LESSEE’S OBLIGATION. The LESSEE agrees to maintain the leased premises in good condition, damage by fire and other casualty only excepted .... The LESSEE shall not permit the leased premises to be overloaded, damaged, stripped, or defaced, nor suffer any waste.
“18. FIRE CASUALTY — EMINENT DOMAIN. Should a substantial portion of the leased premises, or of the property of which they are a part, be substantially damaged by fire or other casualty, ... the LESSOR may elect to terminate this lease. When such fire, casualty, or taking renders the leased premises substantially unsuitable for their intended use, a just and proportionate abatement of rent shall be made, and the LESSEE may elect to terminate this lease if
“(a) The LESSOR fails to give written notice within thirty (30) days of intention to restore leased premises, or
“(b) The LESSOR fails to restore the leased premises to a condition substantially suitable for their intended use within ninety (90) days of said fire, casualty or taking.
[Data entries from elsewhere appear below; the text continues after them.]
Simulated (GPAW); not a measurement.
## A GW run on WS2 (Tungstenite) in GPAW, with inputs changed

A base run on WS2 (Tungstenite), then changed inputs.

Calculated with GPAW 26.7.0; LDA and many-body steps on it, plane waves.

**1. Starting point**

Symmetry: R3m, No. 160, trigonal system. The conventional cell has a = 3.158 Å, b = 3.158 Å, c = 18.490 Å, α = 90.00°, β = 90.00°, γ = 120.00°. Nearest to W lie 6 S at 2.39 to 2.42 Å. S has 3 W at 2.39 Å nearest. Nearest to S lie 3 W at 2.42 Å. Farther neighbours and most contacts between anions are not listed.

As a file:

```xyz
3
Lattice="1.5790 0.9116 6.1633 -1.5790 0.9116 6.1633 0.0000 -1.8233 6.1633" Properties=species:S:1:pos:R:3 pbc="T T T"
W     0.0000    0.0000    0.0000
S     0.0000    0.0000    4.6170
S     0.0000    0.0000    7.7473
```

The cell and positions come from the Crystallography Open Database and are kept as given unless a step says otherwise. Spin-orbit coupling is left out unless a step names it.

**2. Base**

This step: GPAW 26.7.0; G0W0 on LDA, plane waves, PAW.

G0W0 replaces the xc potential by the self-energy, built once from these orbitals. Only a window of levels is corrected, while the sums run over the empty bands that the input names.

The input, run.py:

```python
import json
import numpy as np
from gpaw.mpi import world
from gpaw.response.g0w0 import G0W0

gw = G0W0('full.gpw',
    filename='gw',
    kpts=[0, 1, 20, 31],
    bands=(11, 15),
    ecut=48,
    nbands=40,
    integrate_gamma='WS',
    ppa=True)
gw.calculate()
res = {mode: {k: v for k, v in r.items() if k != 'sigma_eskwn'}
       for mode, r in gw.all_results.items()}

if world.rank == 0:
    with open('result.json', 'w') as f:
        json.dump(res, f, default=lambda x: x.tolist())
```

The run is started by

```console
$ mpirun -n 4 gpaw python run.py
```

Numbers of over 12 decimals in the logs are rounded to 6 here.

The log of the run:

“21. SURRENDER. The LESSEE shall at the expiration or other termination of this lease . . . deliver to the LESSOR the leased premises . . . in good condition, damage by fire or other casualty only excepted . . . .”
Dissenting Opinion
(dissenting). I agree with the court that “[a]s subrogee, Lumber [insurer] has any right of action which Foundry [lessor] might have had against Zoltek [lessee].” Ante at 706. I do not agree, however, that, from the language of par. 6 of the lease and the cover letter attached thereto, Foundry waived or otherwise relinquished its right to maintain a tort action against Zoltek to recover for the fire damage to Foundry’s building caused by Zoltek’s negligence. It of course follows that I also do not agree with the court’s conclusion that “it is clear that Foundry and Zoltek are coinsureds [and] [accordingly, Lumber has no more right against Zoltek than it has against Foundry be
Paragraph 6 of the lease provides:
“RENT ADJUSTMENT. The LESSEE shall pay to the LESSOR as additional rent hereunder when and as designated by notice in writing by LESSOR, fifty-six percent (56%) of Operating Expenses incurred during the calendar year.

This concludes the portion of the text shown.